LNH may well be pretty widely misunderstood, but Abd's view that it is not desirable at all conflicts with my experience of the
reaction of ordinary electors. When preferential voting systems are first introduced to them, it is a common reaction for them to
say "I'll vote only for my first preference because any later preference would count against my most preferred candidate". It is
only when it is explained to them that under the counting rules that will actually be used, a second or later preference can never
harm their first preference, that they begin to see the merit in marking all the preferences they really have. So Later-No-Harm
does seem to be important to ordinary electors, at least here in the UK.
There are two very different situations in which to consider Abd's assertion that purpose of public elections should be to simulate
a process of compromise.
Taking the general first, where an assembly of some kind is being elected (e.g. city council, state legislature, House of
Representative, Federal Senate), the fundamental requirement in a representative democracy is for such an assembly to be
representative of all significant viewpoints among those who vote (as expressed by their votes for the candidates who offer
themselves for election). So the purpose of such an election should be to reflect that diversity. It should not be the purpose of
the election to manufacture some consensus in the determination of the candidates who are to be elected.

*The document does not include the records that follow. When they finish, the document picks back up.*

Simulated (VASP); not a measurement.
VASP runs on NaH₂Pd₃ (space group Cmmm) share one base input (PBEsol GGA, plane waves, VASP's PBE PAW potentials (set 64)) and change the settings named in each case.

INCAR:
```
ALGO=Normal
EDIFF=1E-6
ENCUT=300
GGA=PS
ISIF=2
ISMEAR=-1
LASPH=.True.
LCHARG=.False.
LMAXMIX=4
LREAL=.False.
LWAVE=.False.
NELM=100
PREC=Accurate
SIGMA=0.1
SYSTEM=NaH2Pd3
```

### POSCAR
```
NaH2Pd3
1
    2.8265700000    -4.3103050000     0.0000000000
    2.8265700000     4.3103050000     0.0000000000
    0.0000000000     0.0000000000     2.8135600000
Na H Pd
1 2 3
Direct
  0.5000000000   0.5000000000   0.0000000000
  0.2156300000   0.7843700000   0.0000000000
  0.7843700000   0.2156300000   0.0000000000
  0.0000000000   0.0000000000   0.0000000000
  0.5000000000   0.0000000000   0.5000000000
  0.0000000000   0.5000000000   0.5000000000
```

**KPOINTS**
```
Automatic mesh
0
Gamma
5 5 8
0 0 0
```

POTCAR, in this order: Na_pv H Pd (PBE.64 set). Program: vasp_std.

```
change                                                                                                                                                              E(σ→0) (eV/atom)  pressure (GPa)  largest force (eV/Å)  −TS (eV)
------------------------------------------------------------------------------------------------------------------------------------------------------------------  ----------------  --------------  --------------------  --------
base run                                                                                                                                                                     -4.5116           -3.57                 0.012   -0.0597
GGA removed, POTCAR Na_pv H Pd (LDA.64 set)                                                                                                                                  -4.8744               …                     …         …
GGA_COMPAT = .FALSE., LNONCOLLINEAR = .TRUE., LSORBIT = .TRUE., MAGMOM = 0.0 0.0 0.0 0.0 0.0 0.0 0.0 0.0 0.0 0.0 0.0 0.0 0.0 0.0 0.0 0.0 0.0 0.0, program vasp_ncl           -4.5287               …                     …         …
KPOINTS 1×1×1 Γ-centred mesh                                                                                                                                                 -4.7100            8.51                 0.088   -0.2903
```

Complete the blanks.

Reflecting the diversity of voters' views is, of course, impossible when a single winner is required in a single-office election
(e.g. city mayor, state governor). In this situation there MAY be a case for suggesting that one of the purposes of the public
election should be to simulate compromise. However, even then, most of our voters would expect the winner to be the candidate who
has a majority of the first preferences even if some other candidate had greater overall "compromise" support, i.e. they would
expect LNH to apply and operate. When there is no majority winner they may well be prepared to take a compromising view, but there
are some very real difficulties in putting that into effect for public elections.